One logical implication of holding that a dispute between annuitants and mutual insurers relates to the insurer’s internal affairs would be that any dispute about the meaning of any of the issuer’s policies relates to the firm’s internal affairs—for holders of standard policies, no less than holders of annuities, have remote “ownership” interests in mutual insurers. Yet suits about the meaning of an advertising-injury coverage, or an exclusion for intentional torts, are decided every day without either judge or litigants dreaming that they need to understand or address corporate law. These are disputes about the policies, resolved under insurance law rather than the Model Business Corporations Act and the internal-affairs doctrine. Just so with disputes about the meaning of annuity contracts. A court should proceed in this suit the same way it would if the issuer were a for-profit insurer with shares traded on the New York Stock Exchange rather than a mutual insurer. Judge Flynn relied on New York and Wisconsin insurance law and several states’ laws about marketing but scarcely mentioned Wisconsin’s corporate law. That pretty much shows that this dispute does not concern the internal affairs of a Wisconsin corporation. What’s more, the class relies heavily on Wis. Stat. § 632.62, a provision covering how “participating” policies share in divisible surplus. Section 632.62 is part of Wisconsin’s insurance code rather than its corporate code.

The annuitants are entitled to the full measure of their rights no matter the issuer’s financial structure, but under contract law and insurance law (and potentially securities law, since annuities can be securities if not regulated as insurance policies, see SEC v. United Benefit Life Insurance Co., 387 U.S. 202 (1967)) rather than corporate law. LaPlant and the class have not cited any decision, by any state court, applying the internal-affairs doctrine to claims by annuitants based on promises made in their policies, and we conclude that § 1453(d)(2) does not apply.

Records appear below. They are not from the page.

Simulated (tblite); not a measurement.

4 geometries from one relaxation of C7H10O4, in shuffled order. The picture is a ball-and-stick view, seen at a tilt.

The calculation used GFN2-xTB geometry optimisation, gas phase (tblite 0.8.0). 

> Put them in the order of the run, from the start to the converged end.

The choice-of-law clauses found in about 45% of the annuities reflect their status as regulated insurance products. Many states require insurance policies to be governed by the law of the state in which the insured lives (or the policy is issued) rather than the law of the state in which the insurer is incorporated. And if multiple states’ law applies, this litigation cannot be resolved “solely” under Wisconsin’s corporate law even if it were within the scope of the internal-affairs doctrine (which, to repeat, is isn’t). The district court thought otherwise, proceeding in two steps. First, it applied Wisconsin’s common-law choice-of-law principles, see Heath v. Zellmer, 35 Wis.2d 578 (1967), and found that, in the absence of a choice-of-law clause, Wisconsin law would apply. Second, it concluded that any contract specifying a different set of legal rules is ineffectual as contrary to the public policy reflected in Heath. Because the main function of contractual choice-of-law clauses is to specify a body of law other than the one that would be selected using common-law methods, the upshot of the district court’s decision is that all choice-of-law clauses are invalid in Wisconsin.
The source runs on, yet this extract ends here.